The Digital Economy Bill , what's yours is ours

So you're walking down the street minding your own, while blanking out the majority of the advertisements which cover any free flat surface, when out of the corner you see an image that looks very familiar. You do a double take, then stop and realise that the image being used is one of you’re personal photo’s that you posted on your blog/bookface for you’re friends to see and here it is up on the side of a building.

What do you do?


Well, as it stands you can dispute the misuse of copyright in the small claims court and as long as you can prove ownership, you’re probably quite likely to get a positive result as seen here.

However, getting recompense in the future might be a bit more difficult under new plans in the Digital Economy Bill. A well written article can be read here, however as I understand it after being "lucky" enough to see the misuse of you’re image, you’ll have to prove it's yours. The company that used it can claim that it is an orphan (one which had no identifiable data embedded) so how were they to know it was not free to use. You will then go through a, presumably, lengthy claims process where instead of getting to keep all the proceeds, you’ll settle for a percentage of it split with the government and whatever agency that is being created to deal with this sort of thing.

This seems so ridiculous on so many levels, least of all because the internet is not subdivided by country. Does this mean that abusing British images will be fine but others can’t be used or that the United Kingdom will become home to an orphan image making industry?

Could you imagine this happening to any other digital media industry? The photography industry, just like the music/films/software industry, is losing out to the data sharing that the internet enables but somehow is getting less protection from digital theft, probably because unlike the music industry, the photographic one is largely unrepresented in the public eye.

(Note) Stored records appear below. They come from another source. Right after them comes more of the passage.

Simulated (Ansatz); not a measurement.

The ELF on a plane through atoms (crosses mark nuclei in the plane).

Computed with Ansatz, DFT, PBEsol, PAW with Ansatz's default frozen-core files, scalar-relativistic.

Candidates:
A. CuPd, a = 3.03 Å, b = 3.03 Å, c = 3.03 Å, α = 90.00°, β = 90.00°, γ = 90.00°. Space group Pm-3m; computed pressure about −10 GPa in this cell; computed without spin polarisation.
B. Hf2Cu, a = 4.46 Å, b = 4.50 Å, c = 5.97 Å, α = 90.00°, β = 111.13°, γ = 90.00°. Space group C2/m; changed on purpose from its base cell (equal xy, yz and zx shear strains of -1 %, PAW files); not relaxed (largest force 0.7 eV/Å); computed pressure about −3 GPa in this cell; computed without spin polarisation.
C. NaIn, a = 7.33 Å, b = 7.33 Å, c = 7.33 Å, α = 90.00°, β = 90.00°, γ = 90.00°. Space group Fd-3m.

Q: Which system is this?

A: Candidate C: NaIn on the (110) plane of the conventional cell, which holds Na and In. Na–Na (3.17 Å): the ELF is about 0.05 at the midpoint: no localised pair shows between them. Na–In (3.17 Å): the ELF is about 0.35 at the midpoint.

It seems professional photographers have more to lose from this bill, which is probably true, but amateurs are more likely to be abused, as most don’t think to watermark their images, won’t be looking for their unauthorised use and will be altogether easier targets. As far as I can see if this goes through, which I unfortunately don’t doubt, we can look forward to your family photo’s being used to advertise a Czech grocery stores, and photo’s of you’re son being used for articles that you’d rather not be associated with.